Team members from both the 66th and the 22nd say that placing at the top was no easy task; competition is "pretty stiff," said Sergeant Daland. "Between us and the next winning team there was a 10-second difference, so it was really tight," he said.

Jump teams consist of four parachutists, with an elective alternate on hand if a primary jumper gets hurt. During the Leapfest competition, the four parachutists jump out of a CH-47 Chinook ramp at 1,500 feet, at one-second intervals. Once the parachutes open, the jumpers use wind and parachute speed to maneuver themselves toward a large X placed on a 218-acre drop zone, landing as close as possible to the mark. Each team jumps three times during the competition.

"Each arm of the X is about five meters long, and in the center there's a disc about six to eight inches," explained Staff Sgt. Eric Zwoll, SERE instructor from the 22nd here, who competed with team members Staff Sgts. Kurtis Douge and Garry Mclean, and Senior Airman Ryan Magee. "A person on the ground is keeping an eye on each jumper, and the time from the moment the jumper hits the ground until the moment they reach that disc with their parachute is their final time."

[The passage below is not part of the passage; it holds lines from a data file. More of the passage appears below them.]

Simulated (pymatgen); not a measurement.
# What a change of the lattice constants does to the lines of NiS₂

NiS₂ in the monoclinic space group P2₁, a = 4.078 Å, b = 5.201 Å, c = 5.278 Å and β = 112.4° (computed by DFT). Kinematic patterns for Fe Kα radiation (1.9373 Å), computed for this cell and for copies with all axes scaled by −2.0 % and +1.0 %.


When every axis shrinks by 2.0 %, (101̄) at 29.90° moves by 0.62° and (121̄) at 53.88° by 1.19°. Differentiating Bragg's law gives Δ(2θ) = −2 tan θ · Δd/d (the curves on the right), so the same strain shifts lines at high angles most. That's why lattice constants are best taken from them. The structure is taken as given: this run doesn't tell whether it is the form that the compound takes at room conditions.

The winning time, then, is a combination of each team member's time - the lowest score wins. The 66th's winning team time was 73 seconds, and the 22nd was close behind them with 111 seconds. Senior Airman Magee says their ability to jump on target so well is easily explained ... practice.

"It just comes with the experience of hitting the ground," said the Airman, who was the youngest and newest member of the team with 23 jumps under his belt before the competition. "It's a combination of being able to jump a lot, and being in the right environment."

That "right environment" is the SERE school, where the 60 active parachutists on staff average a joint 1,200 jumps per year, far more than the military's proficiency requirement of one jump per quarter. For the jumpers here, that averages 20 jumps per year, and some parachute even more often than that, according to Sergeant Douge.

"The SERE field is one of the four Air Force designated jump career fields," explained the parachutist, who went to Leapfest as the most experienced on the 22nd team, with 170 jumps behind him. "The main reason we parachute regularly, and this is very important, is to teach aircrew members how to egress, either eject or bail out of a crippled aircraft. If we're teaching it, we shouldn't just know the information from a book; we need to jump out of the airplanes ourselves."

That personal experience gives SERE students a necessary confidence in the instructors, said Sergeant Douge. The ability to jump on target also enables instructors to appropriately demonstrate equipment and procedures.

"Our main focus is demonstrations, and you can't very well demonstrate if you land a mile away from the students who are trying to see you," said Sergeant Douge. "That accuracy practice did give us an advantage in the competition."

Well, perhaps "well-earned lead" would be a better term - these parachutists train hard to be at the top of their game. And now they've come out on top in a competition that included not only U.S. military forces, but also military members from ten other countries, including Bolivia, Germany, Peru, Uruguay and El Salvador. As the major said so perfectly, "proof positive" that they are, in fact, the best in the world.